GMS sees success with two schools in one
Published 3:04 pm Friday, August 28, 2009
Call them Team GMS.
Jai Hill and Alton Abrams combine youthful enthusiasm and technological savvy with the wisdom gained from working with generations of Butler County’s youth.
Hill serves as the principal of Greenville Middle School’s 350-plus 7th and 8th graders, while Abrams, formerly principal at R.L. Austin Elementary School in Georgiana, presides over the nearly 400 5th and 6th grade students.
The transition to two schools under one roof this year has gone “pretty smoothly,” said Hill.
“It helps a lot that I like who I am working with,” he said with a smile.

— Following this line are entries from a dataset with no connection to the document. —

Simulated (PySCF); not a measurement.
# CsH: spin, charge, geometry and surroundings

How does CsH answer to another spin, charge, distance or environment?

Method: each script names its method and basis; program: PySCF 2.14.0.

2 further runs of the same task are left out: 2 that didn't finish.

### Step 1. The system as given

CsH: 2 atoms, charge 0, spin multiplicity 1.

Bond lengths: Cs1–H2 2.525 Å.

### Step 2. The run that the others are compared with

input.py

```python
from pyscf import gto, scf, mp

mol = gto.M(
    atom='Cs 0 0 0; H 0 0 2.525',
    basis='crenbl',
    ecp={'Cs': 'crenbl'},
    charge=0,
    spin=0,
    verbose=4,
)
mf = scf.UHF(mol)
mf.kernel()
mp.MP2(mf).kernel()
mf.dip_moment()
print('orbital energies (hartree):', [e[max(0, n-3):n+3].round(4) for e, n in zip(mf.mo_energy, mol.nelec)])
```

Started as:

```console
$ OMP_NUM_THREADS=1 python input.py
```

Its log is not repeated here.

“I have known Mr. Abrams for about 10 years. We work well together.”
Abrams says dividing the student body into a lower and upper middle school has divided the paperwork and provided “another pair of eyes to watch over the children.”
“I know a lot of these kids’ moms and grandmothers; I know the families and their backgrounds. And I use that as a positive thing,” Abrams, a 37-year veteran of public education in the county, said.
While the situation at the middle school is now more “manageable” than in the past, Hill stresses the school was seeing improvements even before the transition to two administrations was made this year.
“We had already cut disciplinary referrals in half. We’ve been in the running for the Safe School awards. And we’ve made AYP two out of the last four years. Keep in mind, some middle schools never make it,” Hill said.
The high population of special needs students in the middle school and high school makes it much more of a challenge to achieve AYP, he said, and the fact GMS achieved it this year “made us all breathe a sigh of relief.”
“Making AYP gave our teachers that much more confidence they could achieve success any way we were structured. And now, to have Mr. Abrams come and work with us just makes it that much better for all of us,” Hill said. “I hope this is something that is going to last; it’s important for these children to get the attention they need.”
For Abrams, his transition to GMS “is like coming home.”
“I was assistant principal here back in 1992 under Gerald Benson . . . so it is good to be here again. You’ve got youth and his technical expertise and my experience all working for the best possible outcome educationally for our students,” Abrams said.